Trinidad flexes money muscle
Trinidad and Tobago has given notice that it is eager to affirm the role of big brother in the Caribbean Community (Caricom).
The country's Prime Minister Patrick Manning has put forward new proposals for economic cooperation with four of its financially-stressed neighbours.
A previous initiative with Barbados in the 1980s - which included a joint venture air cargo company and a cement factory - ended in relative failure.
The cargo firm has long since disappeared and the cement plant in northern Barbados was eventually rescued by a Trinidad firm.
Mr Manning is clearly prepared to try again as he surveys the difficult landscape in the region.

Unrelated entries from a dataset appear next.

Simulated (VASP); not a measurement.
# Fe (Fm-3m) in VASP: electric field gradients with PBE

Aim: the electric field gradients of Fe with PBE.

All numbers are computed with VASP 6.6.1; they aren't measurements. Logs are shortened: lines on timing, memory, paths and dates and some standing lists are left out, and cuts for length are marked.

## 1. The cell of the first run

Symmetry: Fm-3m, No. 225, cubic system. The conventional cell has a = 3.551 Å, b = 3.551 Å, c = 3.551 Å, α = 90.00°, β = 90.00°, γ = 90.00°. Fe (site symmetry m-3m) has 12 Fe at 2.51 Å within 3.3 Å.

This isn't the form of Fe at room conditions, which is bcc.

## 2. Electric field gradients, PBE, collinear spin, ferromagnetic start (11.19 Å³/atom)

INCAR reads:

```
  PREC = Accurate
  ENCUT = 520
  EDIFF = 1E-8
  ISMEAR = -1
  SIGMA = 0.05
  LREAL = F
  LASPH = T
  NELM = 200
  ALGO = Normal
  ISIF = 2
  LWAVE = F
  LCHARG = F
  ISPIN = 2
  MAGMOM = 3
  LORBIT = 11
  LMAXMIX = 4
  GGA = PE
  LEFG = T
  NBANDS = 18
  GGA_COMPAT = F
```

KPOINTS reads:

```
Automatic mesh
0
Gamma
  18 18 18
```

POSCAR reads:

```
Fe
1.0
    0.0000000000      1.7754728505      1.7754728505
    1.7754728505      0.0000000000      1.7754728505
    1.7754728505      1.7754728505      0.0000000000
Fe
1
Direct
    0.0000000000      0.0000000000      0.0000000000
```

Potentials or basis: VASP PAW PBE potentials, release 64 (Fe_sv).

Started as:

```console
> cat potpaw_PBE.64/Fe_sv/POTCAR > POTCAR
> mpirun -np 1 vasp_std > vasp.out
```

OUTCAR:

"The disparity in the economic position between Trinidad and Tobago and the rest of the Caribbean is sometime that is a source of concern," he told parliament last month.
Mr Manning said the government was considering ideas for projects with Grenada, Jamaica, St Vincent and the Grenadines and Dominica.
Grenada has already confirmed that it had been approached to host an aircraft maintenance facility for Port of Spain's Caribbean Airlines.
Foreign minister Peter David said the plan was another sign of the growing relationship between the two countries.
Perhaps the most significant project is the resurrection of a proposal to sell liquefied natural gas to Jamaica.
Trinidad and Tobago signed an agreement in 2004 to sell Jamaica 1.1 million tonnes of LNG per year for 20 years, beginning in 2009.
Trinidad later said it could not supply the gas to Jamaica because supplies were inadequate.
But Mr Manning told parliament that supplies had become available because the global supply and demand situation for gas has changed.
The two countries had haggled in the past over Jamaica's claim to be sold the product at the same price as Trinidad's principal buyer the United States.
Details like those will have to be fleshed out and feasibility studies conducted.
But Mr Manning said his country "cannot sit idly by" while its neighbours suffered.
Trinidad and Tobago relies on natural gas and oil for 40 percent of its gross domestic product and 80 percent of its exports. The oil portion continues to shrink somewhat.
Even though falling oil prices have hurt Trinidad and Tobago revenues this year, the country is still far better positioned than almost all of the region to weather the economic crisis.
Mr Manning noted that the jobless rate in the Organisation of Eastern Caribbean States (OECS) was between 15 and 25 percent.
He said: "If the economic situation in those countries is unable to guarantee their populations a standard of living to which they aspire, then that is likely to lead to mass migration into the areas where they feel a better way of life might be available."
That argument did not find favour with the Trinidad Guardian newspaper which said that no migration phenomenon had taken place during the past 15years even though Trinidad's growth has generally outstripped Caricom's.
The paper also called on him to provide more evidence that his project will yield for the country.
That was a point taken up strongly by Opposition Leader Basdeo Panday who said, the government should look after its own citizens first.
"Right now, I do not think we can afford this," he said.
Leader of the small opposition Congress of the People party, Winston Dookeran, was more supportive.
"I have no doubt that we should increase our investment (in the region)," he told BBC Caribbean.
Trinidad already has a functioning so-called petroleum fund to help out needy Caricom nations on a case by case basis.
Apart from the migration fears, Mr Manning said Trinidad and Tobago's well-being depended on the health of Caricom, which is the country's second largest trading partner after the United States.
A fifth of exports go to the OECS region, with which Trinidad and Tobago is also seeking to forge an economic union - another sign that it is prepared to flex its financial muscle.